I have felt quite uncomfortable, frustrated, and even confused about the reaction of some who assert “#All Lives Matter” in direct response to the assertion of “#Black Lives Matter.”
The use of the slogan, #All Lives Matter, from my view, seeks to couple the lived experience of the oppressor with the lived experience of the oppressed. From this perspective then its use, #All Lives Matter, although it may be offered as a healing antidote, may have the unintended effect of negating the oppressed person’s experience. I am made to feel guilty then, perhaps even tilted toward a bucket of social shame when asserting #Black Lives Matter to address the hatred of people with my skin color.
Why and how is it that any statement of self love I direct toward myself (and other black folk) by sharing “#Black Lives Matter, can then be viewed as unhealthy, non-inclusive, or viewed as a contrite provocation for violence?
Of course, we are all humans but the irony and sadness is that some of us are afforded human rights while others have to beg for it in the streets. Our systems have failed us when Black and brown people can be killed so promptly, and our systems choose not to investigate the circumstances relating to these deaths any further. I will not pledge allegiance to these systems and believe that it would be unamerican to do so. Using slogans and peaceful protests in order for the barnacled vestiges of institutionalized racism to be removed from our social systems is a good thing that might improve many lives.
The tone and veracity of assertions of #All Lives Matter may express a rampant belief in egalitarianism, altruistic pleas that appear to coerce me into an unwanted and diffuse social position. These responses seem to be designed for Black folk to recant our assertion that #Black Lives Matter. I view some of these assertions #All Lives Matter as an oppressive device whose aim is to silence the veracity of the #Black Lives Matter spiritual intent.

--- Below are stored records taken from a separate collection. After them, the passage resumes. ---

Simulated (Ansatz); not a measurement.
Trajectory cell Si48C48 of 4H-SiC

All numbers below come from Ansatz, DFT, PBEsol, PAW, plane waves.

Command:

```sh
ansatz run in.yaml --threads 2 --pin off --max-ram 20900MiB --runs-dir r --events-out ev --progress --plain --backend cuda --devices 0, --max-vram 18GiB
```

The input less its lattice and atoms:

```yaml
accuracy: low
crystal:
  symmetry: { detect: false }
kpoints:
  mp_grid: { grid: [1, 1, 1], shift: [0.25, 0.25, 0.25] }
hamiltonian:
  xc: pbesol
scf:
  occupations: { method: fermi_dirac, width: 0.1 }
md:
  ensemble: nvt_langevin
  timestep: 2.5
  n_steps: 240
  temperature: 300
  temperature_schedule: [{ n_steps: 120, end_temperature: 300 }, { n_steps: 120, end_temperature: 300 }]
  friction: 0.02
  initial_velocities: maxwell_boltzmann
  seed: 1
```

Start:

That somehow we are made to “eat-the-pie-of-racism-does-not-exist”, we as people of color should blindly trust systems that were often built with unequal social intent is dead wrong. If we believe that our current systems even suggest a biased, unequal, racist system, then we must dismantle them. If All lives truly mattered, then if we follow its slippery logic, the current mass incarceration of people of color in our prison systems can then be justified, warranted, and claimed as evidence that our system of justice is working.
#Black Lives Matter and this statement, while we should not have to say it but apparently still do, grew out of a longstanding historical context. Please think more deeply with reflection and compassion if you choose to respond to #Black Lives Matter by saying #All Lives Matter.
#All Lives Matter, please stop telling me how to feel, particularly if your intent is to deride me into accepting a social, political, and psychological condition connected to group hatred.